ProfiteerIO is a full-stack, end-to-end e-commerce intelligence platform that empowers users to predict optimal product pricing and boost purchasing behavior using real-time data pipelines, machine learning, and a seamless UI experience.
- Demo
- Introduction
- Hackathon Win
- Architecture
- Dataset
- Installation
- Prediction
- UI Dashboard
- Features
- Future Work
- Contributing
- License
For a TLDR; demo, check out the YouTube video showcasing ProfiteerIO in action.
Setting the right price for your products can be a challenge for e-commerce businesses. Price too high, and you risk losing customers; price too low, and you sacrifice profits. So, how do you find the sweet spot in real-time, adapting to shifting market dynamics, product trends, and customer behavior?
Introducing ProfiteerIO- a powerful tool designed to help e-commerce businesses maximize profits by predicting sales under different pricing scenarios.
With ProfiteerIO, you can:
- Seamlessly sync catalog sales data from diverse sources (CSV, JSON, and more) into a robust database or data warehouse using Airbyte.
- Harness the power of AI by training models to predict purchase volumes based on product attributes and pricing strategies with MindsDB.
- Visualize product performance and forecast future sales trends through an intuitive React dashboard.
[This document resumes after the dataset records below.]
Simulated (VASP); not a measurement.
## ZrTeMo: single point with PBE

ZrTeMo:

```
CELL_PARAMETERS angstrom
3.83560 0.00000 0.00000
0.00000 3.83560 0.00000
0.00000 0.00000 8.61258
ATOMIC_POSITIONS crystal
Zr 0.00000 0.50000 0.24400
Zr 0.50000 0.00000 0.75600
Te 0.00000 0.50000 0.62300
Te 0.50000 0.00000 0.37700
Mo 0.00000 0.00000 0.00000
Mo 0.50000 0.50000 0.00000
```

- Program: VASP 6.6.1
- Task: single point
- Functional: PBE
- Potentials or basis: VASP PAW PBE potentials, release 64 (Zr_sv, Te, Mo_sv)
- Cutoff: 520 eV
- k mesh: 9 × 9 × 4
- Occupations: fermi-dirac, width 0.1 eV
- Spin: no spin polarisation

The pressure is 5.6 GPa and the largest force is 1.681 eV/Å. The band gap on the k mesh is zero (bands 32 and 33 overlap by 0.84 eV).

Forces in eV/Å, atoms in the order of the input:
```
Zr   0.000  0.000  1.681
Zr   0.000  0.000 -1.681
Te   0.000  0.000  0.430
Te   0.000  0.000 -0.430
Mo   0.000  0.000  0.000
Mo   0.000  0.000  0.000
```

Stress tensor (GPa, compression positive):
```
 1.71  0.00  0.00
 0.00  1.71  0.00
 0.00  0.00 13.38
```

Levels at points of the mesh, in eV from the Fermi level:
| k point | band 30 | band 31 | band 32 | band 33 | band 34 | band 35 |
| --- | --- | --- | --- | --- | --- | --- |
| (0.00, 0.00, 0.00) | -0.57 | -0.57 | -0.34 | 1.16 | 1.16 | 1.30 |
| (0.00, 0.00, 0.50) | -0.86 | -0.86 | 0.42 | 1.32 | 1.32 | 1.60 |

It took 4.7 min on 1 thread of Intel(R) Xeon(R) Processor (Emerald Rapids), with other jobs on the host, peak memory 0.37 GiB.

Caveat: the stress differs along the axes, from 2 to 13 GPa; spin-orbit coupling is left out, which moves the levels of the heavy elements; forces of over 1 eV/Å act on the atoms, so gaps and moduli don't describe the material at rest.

- Deploy your entire analytics stack on Kubernetes to any cloud provider (AWS, GCP, Azure) with just a few simple configurations using Helm.
ProfiteerIO was the 1st place winner of the Airbyte+MindsDB Hackathon. The project was recognized for its innovative use of Airbyte and MindsDB to create a full-stack e-commerce intelligence platform.
The entire stack is deployed via a Helm chart with modular subcharts for Airbyte, MindsDB, Postgres, and the app components, enabling One-Click Deployment on Kubernetes.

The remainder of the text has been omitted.